Talk about thinking outside the box. Apparently, a group of hackers had the brilliant idea to hack into Tesla’s cloud computing console and turn it into a cryptocurrency miner to their benefit.
The hack was discovered by the CSI team of Redlock, a cloud-based security firm, who found that hackers had targeted Tesla’s Google-based Kubernetes console; which wasn’t even password-protected.
Once they gained access, the hackers then proceeded to obtained credentials from Tesla’s Amazon S3 account, along with the private data that was stored within. Additionally, one of the affected pods also had an Amazon S3 bucket that contained telemetry data.
What makes the feat even more impressive is how the hacker had evaded detection; they installed the mining pool software within an unlisted destination, and even hid the IP address of the mining pool server behind the cloud’s Cloudflare CDN. This basically made it difficult for standard IP and domain-based threat intelligence feeds to detect their activity.
“The mining software was configured to listen on a non-standard port which makes it hard to detect the malicious activity based on port traffic,” Redlock wrote in its blog. “Lastly, the team also observed on Tesla’s Kubernetes dashboard that CPU usage was not very high. The hackers had most likely configured the mining software to keep the usage low to evade detection.”
Redlock has since remedied and rectified the issue. As for Tesla, the company attempted to allay any and all fear about the security compromise by saying that it “maintains a bug bounty problem to encourage this type of research,” and that it had “addressed this vulnerability within hours of learning about it.”

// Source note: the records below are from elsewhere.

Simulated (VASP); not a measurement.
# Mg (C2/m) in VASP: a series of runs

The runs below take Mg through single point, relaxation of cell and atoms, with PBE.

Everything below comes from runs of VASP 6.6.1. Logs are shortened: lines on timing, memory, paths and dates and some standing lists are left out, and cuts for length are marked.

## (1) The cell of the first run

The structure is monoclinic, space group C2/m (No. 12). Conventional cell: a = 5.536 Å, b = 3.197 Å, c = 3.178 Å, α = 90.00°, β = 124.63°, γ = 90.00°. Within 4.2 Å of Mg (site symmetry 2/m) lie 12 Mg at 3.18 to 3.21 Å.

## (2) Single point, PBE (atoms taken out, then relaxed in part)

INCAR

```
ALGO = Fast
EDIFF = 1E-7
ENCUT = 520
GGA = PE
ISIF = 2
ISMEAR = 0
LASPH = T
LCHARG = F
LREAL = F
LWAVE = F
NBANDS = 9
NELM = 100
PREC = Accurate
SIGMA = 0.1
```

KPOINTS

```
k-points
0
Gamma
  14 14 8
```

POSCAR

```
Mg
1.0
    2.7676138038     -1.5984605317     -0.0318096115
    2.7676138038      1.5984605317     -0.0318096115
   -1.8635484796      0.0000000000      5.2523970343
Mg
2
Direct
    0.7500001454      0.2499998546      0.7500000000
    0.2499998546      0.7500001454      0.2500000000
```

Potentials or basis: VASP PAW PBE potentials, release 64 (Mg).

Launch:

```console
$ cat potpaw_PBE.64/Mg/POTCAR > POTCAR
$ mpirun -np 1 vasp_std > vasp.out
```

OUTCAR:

Since the meteoric rise in value of cryptocurrency, cryptojacking has become an increasingly lucrative form of revenue for hackers. Obviously, Tesla isn’t the first big company to have its cloud servers cryptojacked. According to Redlock, Aviva, a British multinational insurance company had its cloud system cryptojacked by hackers.
Gemalto, the world’s largest SIM card manufacturer – also a client of Redlock – was also another victim whose cloud system was discovered to have been hacked and turned into cryptocurrency miners.